Skandia says it is not just looking to acquire stakes in restricted firms and is in discussions with a number of IFAs about taking a small stake.
Managing director of UK Peter Mann says IFA firms would not need to class themselves as restricted just because the provider owned a small stake.
Mann says: “Firms we could look to take a stake in would not necessarily have to be restricted. Some of the businesses we have spoken to already are not currently restricted.
“If we get the chance we will take small stakes in firms of between five and 10 per cent. That is as much as we are prepared to take.
“We do not want to own adviser businesses or have any influence.
“There are some businesses that have the ability to grow but are constrained by capital and if there is anything we can do to help without exerting undue influence then it is part of the business plan to do that.”

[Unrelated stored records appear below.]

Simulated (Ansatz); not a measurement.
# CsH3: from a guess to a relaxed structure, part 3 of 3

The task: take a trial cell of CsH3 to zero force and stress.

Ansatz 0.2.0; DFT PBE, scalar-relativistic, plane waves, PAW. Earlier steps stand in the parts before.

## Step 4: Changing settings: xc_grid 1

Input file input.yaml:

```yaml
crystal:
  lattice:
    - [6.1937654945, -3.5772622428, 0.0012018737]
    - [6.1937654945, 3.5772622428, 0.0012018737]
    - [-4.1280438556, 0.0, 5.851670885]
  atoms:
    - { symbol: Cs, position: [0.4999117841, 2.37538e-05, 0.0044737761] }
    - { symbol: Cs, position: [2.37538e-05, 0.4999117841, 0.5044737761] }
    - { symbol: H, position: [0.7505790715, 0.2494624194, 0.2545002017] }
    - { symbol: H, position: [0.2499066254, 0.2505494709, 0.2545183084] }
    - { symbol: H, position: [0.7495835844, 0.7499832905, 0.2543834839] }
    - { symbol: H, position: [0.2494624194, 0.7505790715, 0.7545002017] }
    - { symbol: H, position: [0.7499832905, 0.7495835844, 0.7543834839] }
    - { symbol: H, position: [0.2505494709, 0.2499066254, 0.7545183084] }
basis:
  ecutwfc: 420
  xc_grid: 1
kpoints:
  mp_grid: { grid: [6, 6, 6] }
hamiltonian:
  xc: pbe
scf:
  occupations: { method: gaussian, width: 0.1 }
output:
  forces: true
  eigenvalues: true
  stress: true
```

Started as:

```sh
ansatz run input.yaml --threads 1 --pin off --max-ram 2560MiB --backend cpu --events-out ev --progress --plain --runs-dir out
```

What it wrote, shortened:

Mann declined to reveal the exact number of firms Skandia is in discussions with, but says the current number is fewer than 10.
In October, Money Marketing revealed Skandia was in talks with Keith Carby’s restricted venture Caerus Capital Group over taking a stake in the firm. Mann declined to comment on any potential deal.
Forty Two Wealth Management partner Alan Dick says: “I do not think this would have to affect a firm’s independence.
“It would clearly add a conflict of interest but every firm has conflicts of interest, the issue is whether they are identified and systems are put in place to manage them.”